New York City Mayor Zohran Mamdani has unveiled Neighborhood Builders Fast Track, an expedited process designed to speed the delivery of affordable housing on city-owned land.
Under this new initiative, the city’s Department of Housing and Preservation Development (HPD) will pre-qualify affordable housing builders and shorten the pre-development Request for Proposals (RFP) process by eight months for certain projects, half the time it would usually take to complete.
HPD is releasing a Request for Qualifications (RFQ) for affordable housing developers who will pre-qualify for the Neighborhood Builders program, with a focus on nonprofit organizations and minority- and women-owned businesses. Once development teams have been qualified, the faster Neighborhood Builders process will be used at sites across the city, with the goal of delivering 300 new affordable homes, including around 100 affordable homeownership opportunities. The RFQ deadline is May 8 and HPD anticipated the Neighborhood Builders Fast Track will advance the development of as many as 1,000 new homes over the next two years.
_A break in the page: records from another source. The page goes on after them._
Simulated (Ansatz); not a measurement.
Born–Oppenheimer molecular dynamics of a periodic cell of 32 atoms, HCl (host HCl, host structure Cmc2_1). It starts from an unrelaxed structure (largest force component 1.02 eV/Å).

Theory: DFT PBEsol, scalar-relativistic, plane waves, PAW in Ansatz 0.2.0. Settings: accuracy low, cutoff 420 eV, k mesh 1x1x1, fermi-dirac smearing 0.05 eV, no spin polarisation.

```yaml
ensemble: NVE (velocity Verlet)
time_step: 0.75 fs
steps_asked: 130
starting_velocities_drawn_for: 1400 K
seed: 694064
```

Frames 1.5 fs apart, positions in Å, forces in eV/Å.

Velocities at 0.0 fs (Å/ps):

“Our city is facing a historic housing crisis – the last thing we need to do is tie ourselves in red tape,” said Mamdani in a statement. “The Neighborhood Builders Fast Track will speed up housing development and make it faster to build on city-owned land. This administration is willing to move at the speed of need to make this a city New Yorkers can continue to call home.”






















is this for illegals aliens? if illegals were taken out of city would you need more housing?
On the face of it, this does sound like a worthwhile project. Fingers crossed that it comes to fruition and that there isn’t widespread graft and payola to sully something that sounds like it could help those in need of affordable housing.
The rules of New York will never change. You have to pay union wages, even if you hire nonunion workers, and the fees and permits and everything involved. It’s not going to create affordable housing, unless it’s totally subsidized housing paid for by taxpayers.
300 homes? Whoopee! That will really make a dent in the availability problem.